From Foster Care With A Purpose

A family helps a young boy learn to ride a bicycle outdoors.

Sisters in the Wind: Indigenous YA Thriller Centers a Former Foster Youth and the Power of ICWA

Bestselling Ojibwe novelist Angeline Boulley returns this fall with Sisters in the Wind, a young adult thriller that places a former foster youth at the heart of the action while spotlighting the stakes of the Indian Child Welfare Act (ICWA). The story follows Lucy Smith, an Ojibwe teen whose childhood is shaped by a carousel of placements before she begins, as a young adult, to reclaim safety, culture, and kin.

Told across two timelines and set in Michigan, the novel tracks Lucy’s past flight from people who harmed her in care and her present-day work supporting ICWA—the federal law designed to keep Native children connected to their families and tribes. As Lucy navigates threats old and new, she’s pulled into a high-pressure case that tests whether systems will honor tribal sovereignty or repeat the mistakes that sever children from their communities.

Boulley aims to show the difference between what happens when ICWA is ignored and when it’s implemented as intended. Rather than lecturing, the book uses a fast, propulsive mystery to reveal how caseworker decisions, court rulings, and everyday biases shape a child’s life. Along the way, readers encounter the familiar realities foster youth often describe—sudden moves, disrupted schooling, and the small humiliations that linger—set against the healing force of culture, language, and extended family.
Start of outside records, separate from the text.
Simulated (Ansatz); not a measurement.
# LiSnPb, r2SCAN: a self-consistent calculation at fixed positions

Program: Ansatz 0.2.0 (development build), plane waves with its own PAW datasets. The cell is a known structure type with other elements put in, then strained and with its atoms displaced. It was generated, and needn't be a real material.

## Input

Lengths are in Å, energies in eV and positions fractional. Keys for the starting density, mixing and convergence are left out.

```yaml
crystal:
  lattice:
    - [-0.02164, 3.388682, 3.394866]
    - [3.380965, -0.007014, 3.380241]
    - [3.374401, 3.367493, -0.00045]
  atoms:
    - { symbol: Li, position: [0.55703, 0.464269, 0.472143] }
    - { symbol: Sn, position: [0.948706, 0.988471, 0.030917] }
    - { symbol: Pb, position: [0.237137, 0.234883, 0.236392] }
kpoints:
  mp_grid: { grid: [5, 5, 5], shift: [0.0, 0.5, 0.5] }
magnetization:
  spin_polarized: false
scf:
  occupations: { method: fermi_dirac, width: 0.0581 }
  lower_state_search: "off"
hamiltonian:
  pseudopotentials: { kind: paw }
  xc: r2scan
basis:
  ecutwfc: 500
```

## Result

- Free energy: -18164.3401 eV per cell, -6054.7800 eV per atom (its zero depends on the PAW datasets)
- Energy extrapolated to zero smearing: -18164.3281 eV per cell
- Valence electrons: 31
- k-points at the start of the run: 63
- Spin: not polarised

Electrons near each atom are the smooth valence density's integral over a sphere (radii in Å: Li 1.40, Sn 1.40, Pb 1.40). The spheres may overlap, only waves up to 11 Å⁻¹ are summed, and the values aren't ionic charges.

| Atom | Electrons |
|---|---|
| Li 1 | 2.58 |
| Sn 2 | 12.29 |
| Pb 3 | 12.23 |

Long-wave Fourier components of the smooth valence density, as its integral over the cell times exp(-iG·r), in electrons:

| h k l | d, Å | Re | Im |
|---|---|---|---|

Lucy’s journey is grounded in community: aunties who refuse to give up on her, peers who understand the scars of care, and tribal leaders working to protect the next generation. As the plot tightens, Sisters in the Wind argues that belonging is not a luxury but a lifeline—and that public policy has human faces.

The novel also lands in the long shadow of recent legal battles over ICWA, giving teens and adults alike a story that reframes headlines through one girl’s fight to be seen as family, not a file number. For readers outside child welfare, it’s a page-turner with heart; for those inside the system, it’s a reminder that the choices made in offices and courtrooms echo for years.